Wyoming Arts Council

At Summit, Overton to address "rural genius"


Patrick Overton, director of the Front Porch Institute in Astoria, Oregon, will be the luncheon speaker from noon-1 p.m. on Friday, Oct. 19, at the Wyoming Arts Summit in the Casper Events Center. From 1:15-2:30 p.m. that day, he will conduct a workshop, “Strengthening Rural Communities through the Arts.” To register for the conference, go to the Wyoming Arts Council web site.


Here’s his bio:

Patrick Overton created the Front Porch Institute in 1996 while he was a tenured faculty member at Columbia College in Columbia, Missouri. It’s dedicated to creating resources for community arts and community cultural development. In addition to his teaching responsibilities at Columbia College as Associate Professor of Communication and Cultural Studies (1985-1999), he served as the founding Director of the Columbia College Center for Community & Cultural Studies which focused on developing resources, curricula, and training experiences to enhance rural and small community cultural development. His work in this area is now incorporated in his role as Director of the Front Porch Institute. He is the recipient of the 1997 Missouri Arts Award, recognizing his “creative and outstanding service that has made an important and lasting contribution to the arts in Missouri.” In addition, in 1997, the Missouri House of Representatives passed a special resolution honoring his work in Missouri.

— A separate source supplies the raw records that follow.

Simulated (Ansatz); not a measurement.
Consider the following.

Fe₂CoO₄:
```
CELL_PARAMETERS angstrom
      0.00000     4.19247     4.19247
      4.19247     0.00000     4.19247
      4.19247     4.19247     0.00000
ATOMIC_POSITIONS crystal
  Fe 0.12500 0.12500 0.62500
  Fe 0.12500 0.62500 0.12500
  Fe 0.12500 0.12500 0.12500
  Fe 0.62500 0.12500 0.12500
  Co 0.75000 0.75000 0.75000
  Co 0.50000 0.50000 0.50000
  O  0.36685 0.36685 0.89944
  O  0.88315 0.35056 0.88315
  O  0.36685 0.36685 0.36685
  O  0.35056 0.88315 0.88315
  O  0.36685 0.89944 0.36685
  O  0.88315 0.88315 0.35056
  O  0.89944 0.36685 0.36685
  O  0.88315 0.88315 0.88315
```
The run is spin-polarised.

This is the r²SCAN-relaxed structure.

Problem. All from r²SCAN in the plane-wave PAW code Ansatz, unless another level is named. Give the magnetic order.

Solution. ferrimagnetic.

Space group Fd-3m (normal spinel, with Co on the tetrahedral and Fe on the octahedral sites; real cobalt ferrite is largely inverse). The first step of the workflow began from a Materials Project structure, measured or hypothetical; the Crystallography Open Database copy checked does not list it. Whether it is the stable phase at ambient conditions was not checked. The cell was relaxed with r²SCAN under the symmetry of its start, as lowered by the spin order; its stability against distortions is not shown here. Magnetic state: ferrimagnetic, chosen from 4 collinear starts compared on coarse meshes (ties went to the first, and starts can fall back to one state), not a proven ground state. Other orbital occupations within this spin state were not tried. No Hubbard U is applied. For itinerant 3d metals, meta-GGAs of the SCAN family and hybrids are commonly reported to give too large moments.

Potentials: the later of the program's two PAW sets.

Obtaining a Ph.D. in Communication in 1987, Overton studied as a Gregory Fellow and a College of Arts and Science Graduate Fellow at the University of Missouri, His area of concentration was organizational communications with collateral work in community development. His ongoing research in organizational communication focuses on 501 (c)(3) not-for-profit, community-based organizations, exploring ways to develop and strengthen the vital contribution they make to the community-making process.
Patrick’s work through the Front Porch Institute focuses on non-profit, community-based organizational development, facility assessment, strategic planning, cultural assessment, and cultural planning. While he works with organizations of all types and sizes, he continues to address the special needs of smaller organizations in rural and small communities. His workshop topics include nonprofit organizational development, paid and non-paid staff development (in particular, managing stress and burnout), grant writing, board development, cultural diversity, arts education and exploration of the relationship between the arts, healing and spirituality.

A teacher, scholar, poet, playwright, author, lyricist, speaker, and visual artist, Patrick has devoted his entire adult life to exploring human communication, designing and building organizational systems that enhance the development of the human community, and creating innovative resource networks to help people in rural and small communities nurture the invisible culture of “Rural Genius.”

Patrick is an ordained minister in the Christian Church (Disciples of Christ), having served as a bi-vocational parish minister to rural and small community churches for eighteen years. A native Californian raised in the San Francisco Bay Area, he lived 31 years in the Midwest. Overton currently lives in Astoria, Oregon, where he resides with his wife, Lindi.